Wednesday, November 6, 2013
A couple of weeks ago, I posted on the South Carolina Supreme Court's failure to issue a final decision in the school finance case that has been on its docket since 2008. The case has been before the court so long that it reheard the case in September 2012. Based on the oral argument, three of the five justices appeared willing to rule in favor of the plaintiffs, but two others were far less certain, if not adverse. Since early this spring, I have speculated that the hold-up in a final decision was related to the Court's attempt to reach consensus. In South Carolina, consensus might be especially important.
South Carolina's Supreme Court justices are elected by the legislature. A large percentage of justices are also former legislators. And South Carolina's legislature pays less respect to its governor and its courts than most other states. In that climate and given the enormity of school finance, a supreme court justice might question how seriously its legislature would take at 3-2 decision. A legislator might say: why not stall and wait till the odds change or we appoint a new justice who sees it our way?
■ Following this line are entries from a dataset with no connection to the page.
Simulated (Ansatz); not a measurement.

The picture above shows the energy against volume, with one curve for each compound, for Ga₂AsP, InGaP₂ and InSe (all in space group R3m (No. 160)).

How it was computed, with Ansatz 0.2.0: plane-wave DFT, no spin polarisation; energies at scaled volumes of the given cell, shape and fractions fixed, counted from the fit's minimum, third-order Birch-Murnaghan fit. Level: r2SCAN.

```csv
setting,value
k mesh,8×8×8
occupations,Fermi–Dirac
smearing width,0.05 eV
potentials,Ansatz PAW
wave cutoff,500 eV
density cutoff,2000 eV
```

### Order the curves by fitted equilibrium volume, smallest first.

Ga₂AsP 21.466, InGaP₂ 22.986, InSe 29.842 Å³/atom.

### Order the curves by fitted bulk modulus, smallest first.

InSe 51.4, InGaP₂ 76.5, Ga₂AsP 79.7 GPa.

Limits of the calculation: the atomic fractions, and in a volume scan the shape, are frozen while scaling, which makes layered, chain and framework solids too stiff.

My suspicion that a desire for a fourth or fifth vote was holding up the opinion was confirmed this week in a public hearing before the state's judicial merit selection commission. Before the commission, the Court's chief justice, Jean Toal, acknowledged that Court was "struggling" to decide the case. Even more poignantly, she stated that cases like the school funding case “take an awfully long time to try to speak with anything like one voice.” Also tied up in the delay may be the fact that an Associate Justice, Costa Pleicones, is running to take Toals' place as chief. His primary complaint: the lag time on deciding cases. The problem is that I had initially pegged Pleicones as the Justice who might be willing to go with the majority but was openly concerned about the wisdom of intervening in school finance. In other words, while he raises a valid general point about lagging decisions, but he may very well be the 4th vote that Toal is waiting on in the school finance case. Regardless, the question is whether unanimity or near unanimity is worth the cost?
The U.S. Supreme Court certainly saw it as being of the utmost importance in Brown v. Board of Education, as well as other decisions that followed. It believed the public would never accept integration if the Court itself was divided on the issue. School finance is not desegregation, but it does strike at the core function of local government and its biggest budget item. Thus, the stakes and the contentious surrounding it cannot be discounted. From this perspective, reaching for unanimity makes sense. On the other hand, if unanimity never comes, then each day wasted on unanimity was a day the Court abdicated its responsibility. A 3-2 decision serves students far better than no decision at all. Students do have rights and the law is what the majority—even if it is just a 3-2 majority--says it is, not what a hold out judge wants the law to be.